Congress, Russia, and Sanctions
Congressional interest is growing in enacting sanctions on Russia related to its continuing aggression against Ukraine and its efforts to influence the US presidential election. These would codify and supplement sanctions applied by the Obama administration through executive action.
Congress should proceed in a smart way that maximizes the prospects that sanctions will succeed in achieving their goal. Their goal is not simply to punish Moscow but to effect a change in Kremlin policy.
Unfortunately, congressional sanctions against Russia have a checkered history. The Jackson-Vanik amendment, passed into law in 1974, denied the Soviet Union (and later Russia) permanent normal trade relations status with the United States until Moscow allowed free emigration for religious minorities, particularly Soviet Jews.

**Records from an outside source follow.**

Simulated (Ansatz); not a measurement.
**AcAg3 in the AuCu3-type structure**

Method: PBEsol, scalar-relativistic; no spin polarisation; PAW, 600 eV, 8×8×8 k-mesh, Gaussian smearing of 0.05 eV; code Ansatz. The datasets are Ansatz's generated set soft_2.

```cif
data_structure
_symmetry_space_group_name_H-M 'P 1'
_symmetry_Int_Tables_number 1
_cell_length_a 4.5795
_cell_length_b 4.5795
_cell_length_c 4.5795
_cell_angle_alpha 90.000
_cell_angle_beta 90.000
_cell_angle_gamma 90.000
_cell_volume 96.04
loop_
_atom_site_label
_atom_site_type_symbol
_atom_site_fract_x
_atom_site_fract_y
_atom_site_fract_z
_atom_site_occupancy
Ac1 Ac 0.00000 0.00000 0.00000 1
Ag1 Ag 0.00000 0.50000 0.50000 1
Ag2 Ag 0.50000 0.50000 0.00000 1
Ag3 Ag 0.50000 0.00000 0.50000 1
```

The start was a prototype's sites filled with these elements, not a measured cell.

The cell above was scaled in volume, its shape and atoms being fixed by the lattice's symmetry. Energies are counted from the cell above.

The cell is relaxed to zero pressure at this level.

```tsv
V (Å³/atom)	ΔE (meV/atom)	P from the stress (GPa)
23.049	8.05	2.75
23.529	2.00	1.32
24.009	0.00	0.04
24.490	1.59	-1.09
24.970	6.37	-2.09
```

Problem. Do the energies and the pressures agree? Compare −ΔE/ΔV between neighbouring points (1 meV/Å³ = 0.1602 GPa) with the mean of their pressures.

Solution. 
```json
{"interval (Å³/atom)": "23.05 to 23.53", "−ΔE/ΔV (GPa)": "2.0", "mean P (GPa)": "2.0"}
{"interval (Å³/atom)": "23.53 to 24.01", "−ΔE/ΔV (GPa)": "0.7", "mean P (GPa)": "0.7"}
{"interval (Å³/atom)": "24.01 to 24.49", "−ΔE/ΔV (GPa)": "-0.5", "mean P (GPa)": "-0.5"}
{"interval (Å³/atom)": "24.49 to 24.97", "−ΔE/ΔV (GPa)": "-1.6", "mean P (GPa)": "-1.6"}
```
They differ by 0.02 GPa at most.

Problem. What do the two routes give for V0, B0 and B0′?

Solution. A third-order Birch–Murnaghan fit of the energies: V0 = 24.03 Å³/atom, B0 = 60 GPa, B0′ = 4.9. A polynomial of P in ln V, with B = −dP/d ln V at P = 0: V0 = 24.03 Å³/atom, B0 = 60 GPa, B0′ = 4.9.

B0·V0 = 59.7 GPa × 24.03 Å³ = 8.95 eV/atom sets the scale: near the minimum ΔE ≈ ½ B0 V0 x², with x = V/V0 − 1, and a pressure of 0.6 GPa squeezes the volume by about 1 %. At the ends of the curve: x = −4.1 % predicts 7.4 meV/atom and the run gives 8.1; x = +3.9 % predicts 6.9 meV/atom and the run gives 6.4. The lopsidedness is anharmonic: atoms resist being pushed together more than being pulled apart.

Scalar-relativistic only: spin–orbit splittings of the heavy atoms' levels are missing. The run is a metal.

Following the collapse of the Soviet Union in 1991, the Russian government opened the gates. Hundreds of thousands of Russian Jews left, bound for Israel, the United States, and Europe. In 1994, the Clinton administration found Russia in full compliance with the Jackson-Vanik amendment’s requirements.
Despite that, Russia remained subject to the amendment for another eighteen years. Congress only graduated Russia from Jackson-Vanik and granted it permanent normal trade relations status in 2012—when US business faced the prospect of losing access to certain World Trade Organization benefits. Congress, moreover, wrapped the Jackson-Vanik graduation provisions into the Magnitsky Act, which imposed a new set of sanctions on Russia.
The problem with the Jackson-Vanik narrative is that Russia may not pay much heed to new congressional sanctions. Executive branch sanctions, on the other hand, can be applied, and lifted, quickly. In connection with the Kremlin’s aggression in eastern Ukraine, the Obama administration issued four executive orders setting visa and financial sanctions on individuals as well as broader sanctions on the Russian financial, defense, and energy sectors.
President Trump has suggested, however, that he might lift sanctions even if Moscow does nothing. That would abandon significant leverage and break with the sanctions regime imposed by the European Union. Concern about Mr. Trump’s position on sanctions has helped motivate congressional action.
Last week, 10 senators, led by Republicans John McCain and Lindsay Graham and Democrat Ben Cardin, unveiled the Countering Russian Hostilities Act of 2017. It would codify in law the Obama administration sanctions as well as apply new sanctions, including in response to Russia’s interference in the US presidential election.
Congress should proceed with this legislation, understanding that the objective is not just punishment but to persuade Moscow to change its behavior. As it moves forward, Congress should keep in mind several points.
First, sanctions should be related to particular actions, and the Kremlin should have a clear understanding of what it must do to gain sanctions relief. For example, over the past two years, the West has tied the lifting of those sanctions arising from Russia’s involvement in the conflict in eastern Ukraine to Moscow’s full implementation of the 2015 Minsk settlement accord.
Second, set realistic conditions for sanctions relief. The risk of overreach is that, if the Russian government concludes that the political and other costs of compliance far outweigh the benefit of getting the sanctions lifted, there will be no compliance. Another reason to consider setting realistic conditions as regards Ukraine-related sanctions is to maintain consistency with the European Union and a united Western front.
Third, do not double sanctions up. A sanction that is put in place because Russia continues a simmering conflict in eastern Ukraine should not also be applied because of Russian interference in the US election campaign. If Moscow sees that it must meet different sets of conditions in order to get a sanction lifted, the chances that it will meet either set are greatly reduced. Why take an action to meet a condition if the sanction would remain in place for some other reason?
Fourth, include a mechanism for rapid lifting of a sanction if the underlying condition is met. Moscow should have good grounds to believe that, if it takes the desired action, the sanction will quickly come off.
A growing mood on Capitol Hill favors enacting sanctions on Russia, and that appears necessary in light of the president’s view of their efficacy. Congress should, however, tailor its sanctions legislation to strengthen the prospect that sanctions will succeed in effecting a change in Moscow’s policy.
Steven Pifer is a senior fellow in foreign policy at the Brookings Institution’s Center for 21st Century Security and Intelligence.